An Outfit You Could Wear in Sainsbury's and Get Only Admiration
Monday 18th December, 2023
Automated fashion design, Clothing photos, Corsets

You could wear this in Sainsbury's and get only admiration.

What it is is more output from ChatGPT4, a continuation of Saturday's dialogue. One of my corsets is the leather waistcoat I described there. It's great for posture, as it pulls the shoulders back. I'd seen similar items referred to as bodysuits, and I asked ChatGPT4 to show me one for a man. It did, this:

Having established that ChatGPT4 in conjunction with DALL-E could draw this kind of corset in isolation, I asked it for: "a man wearing such a corset as part of a complete outfit. The corset should be worn over a puffy shirt with long gathered leg-of-mutton sleeves. Its wearer should also be wearing a voluminous velvet skirt, of luxurious smooth sheened velvet adorned with electric blue lightning flashes. The corset should be tight soft black leather, with one lightening flash centrally placed. The puffy shirt should have a colour or colours which harmonise with these. The man should be 6 foot 4 tall with a 25 inch waist and blond hair." The result was this:

What's going on here? Current "AI" drawing programs are not terribly good at relationships. They don't really understand words such as "on" and "at". Consequently, they tend to "leak" attributes and components, losing them or putting them in the wrong place or with the wrong object. They are also not good with sequences of repeated items such as buttons and the peg-and-eye fasteners on the front of a corset. When I asked ChatGPT4 to draw "a table. On it is a red brick. On the red brick, is a green brick. To the left of the red brick is a blue brick. To the left of the blue brick is a violet brick. On the violet brick is a carmine pyramid", it produced this:

The colours are there, and so are the tabletop and the pyramidality. But the bricks are certainly not arranged in the way I specified. And something similar has happened with my design. There is an attribute of leatherness, but it has leaked into the shirt. The front of the corset appears to have some kind of silver fastener, but it also has lacing, which would normally be at the back. I don't see any flashes on the skirt; and that on the corset is not central. Nevertheless, it's a striking outfit, and one I'd happily try. And "AI" programs will improve — there are some very clever people trying to overcome their limitations.

Going back to dress, ChatGPT4's picture didn't show the man's feet. I asked for one that did, but this drifted the design considerably. The puffiness of the leg-of-mutton sleeves is leaking into the legs, trousers are appearing, and on the back of the third figure, a flash continues from corset to skirt:

I then asked for a real-world setting: the shelves in Sainsburys, shopping for a jar of Sun-Pat peanut butter and a tin of baked beans. Would the context tone down the design?
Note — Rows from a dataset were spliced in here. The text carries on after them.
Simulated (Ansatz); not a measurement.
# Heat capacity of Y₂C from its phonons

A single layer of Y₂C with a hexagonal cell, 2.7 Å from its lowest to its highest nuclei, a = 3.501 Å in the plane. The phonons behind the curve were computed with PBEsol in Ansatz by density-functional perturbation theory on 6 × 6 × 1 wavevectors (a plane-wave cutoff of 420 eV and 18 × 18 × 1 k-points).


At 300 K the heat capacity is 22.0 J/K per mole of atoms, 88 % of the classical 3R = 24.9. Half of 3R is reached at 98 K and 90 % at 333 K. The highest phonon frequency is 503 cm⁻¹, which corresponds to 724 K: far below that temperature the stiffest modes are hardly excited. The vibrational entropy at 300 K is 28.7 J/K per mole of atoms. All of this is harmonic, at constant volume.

It does tone down the exuberant volume, but the guy looks too heroic. His hair is unmessed, but still, you'd expect to see him conquering dragons, not chasing discounts. So: "Make the man be putting the peanut butter jar in a Sainsburys shopping trolley. Keep his blond hair, and keep his outfit exactly as it is. But make the face a bit rounder, with scholarly black-framed round glasses. The hair should be a little bit messy, as at the end of a working day."

I then tried to restore the costume to the original topic: "Give the man a long corset as in the previous image, but keep the rest of the attire."

But: "The man in the image above that has a calmer, rounder, less morose face."

I'm eagerly awaiting the time when we understand the mathematical space inhabited by these programs well enough to ask for conceptual search-and-replace: change the face, or change the skirt, but leave all else the same. That will come. In the meantime, one can still generate some stunning designs.